September 7th came and went, and hopefully, you’ve been able to pick up and play Marvel’s Spider-Man. Insomniac Games’ newest release is getting a great reception, and, yes massive sales numbers that broke all sorts of Sony records. You can check our review out here. Now, I wanted to highlight something in the game that most people probably won’t notice, and something I disagree with our review: how the game handles its collectibles.
Having collectibles in open-world games is nothing new. I still remember searching down hidden packages in GTA III back in 2001. I looked high, low and in corners. I checked guides to see if I was missing anything. I eventually fell in love with looking around in open-worlds, and it has a lot to do with finding these collectibles. Over the years though, my interest in locating these items dwindled for too many reasons to list here. In short, most games make it hard to keep my interest in searching, and a lot of it comes down to in-game tracking issues.
As time went on, I’ve noticed developers have understood these issues. Think back to any of the early GTA games. Finding those hidden packages became a chore. You knew there was 100, but knowing where they were was a Herculean task. There wasn’t much in the way of an in-game way to keep track of your progress. Now, developers have added progress bars and stats, breaking down how many collectibles there are in each area of the world. That progress has helped, but Spider-Man takes it to another level, and I love it.

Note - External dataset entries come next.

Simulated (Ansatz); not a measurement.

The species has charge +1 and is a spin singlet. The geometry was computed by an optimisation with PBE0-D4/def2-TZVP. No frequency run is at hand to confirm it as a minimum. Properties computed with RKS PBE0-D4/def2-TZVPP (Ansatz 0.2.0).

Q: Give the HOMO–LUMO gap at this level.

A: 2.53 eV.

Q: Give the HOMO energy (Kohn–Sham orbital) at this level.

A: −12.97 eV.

In Spider-Man, Insomniac gives you a handful of ways to find the collectibles. In this case, I’m talking about the backpacks. In the story, Peter left 55 (how did he afford that many backpacks?) over the city during his early years as a crime-fighting superhero. Shortly after the game begins, you are given the ability to track these down and find the contents within.
Now, most games would give you a basic breakdown of where these items are located, but as I said above, Spider-Man gives you every tracking possibility. The game is basically giving you no excuse for not finding the collectibles (and all other side missions for that matter).
Let’s start with the map. New York City is broken down into multiple territories, each with their own stat sheet. On top of that, the map has each backpack shown as a green icon, essentially forgoing the entire hunting process right off the bat. Next, while playing, if you click R3 the screen turns grey and highlights important information. If you do that while looking in the general direction of the backpack, the same green icon from the map will show on your screen. Get closer to the designated area, and a green beam of light will shine into the sky. Get even closer, and you’ll hear an audio cue to help you locate the backpack. If you are still struggling to find it, press R3 one more time and the backpack will be highlighted in yellow.
In total, that’s five different ways to find these elusive backpacks. Keep in mind; this is all in-game. There’s no reason to turn to a guide or a walkthrough. Spider-Man turned what could have been an activity that takes a dozen or so hours, and turns it into a couple of hours at most. Now, why is this such a fantastic idea?
Because it turns a menial task that’s been around for years in games, into a must do activity. Look, I love completing games. I’m always satisfied when that percentage meter hits 100, or when those checkboxes are filled. I love getting that Platinum trophy on PlayStation.
But I don’t have the time to do all of that anymore.
Insomniac understands how tedious searching for these tchotchkes can be. Most of the time, the hunt for these items are saved for the end after you’ve completed the main game. By that time, I lack the drive to continue looking for something hidden in the world. Now more than ever, I have to move on to the next game, whether it’s for this site or personal playtime.
Think back to the seminal God of War. I fell in love with Kratos and Atreus’ journey earlier this year. While I do have an interest in completing the game 100 percent, tracking down Odin’s Ravens is something I’d rather not do. They’re a pain to locate. Yes, the game has a breakdown of how many are in each location, but once you go to the area, good luck finding those hidden birds.
I can continue to list dozens of games where this is an issue. I’m missing three orbs in the original Crackdown. I had to buy a guidebook to find all the feathers in Assassin’s Creed II. I have missing items in Horizon: Zero Dawn that leave holes in my knowledge of the world, again, I could go on and on all because of a lack of a proper in-game tracking system.
Spider-Man makes me want to collect everything in the game. As of this writing, I’m a little past Act 2, and I have 78% of the game completed. Every time a new collectible or side mission is introduced, I stop playing the main quest and finish those. All because how easy Insomniac made it. I’m no longer wandering aimlessly around a giant open world but now dedicated to completing this game top to bottom. Thanks, Spider-Man and thank you Insomniac for rejuvenating that passion again.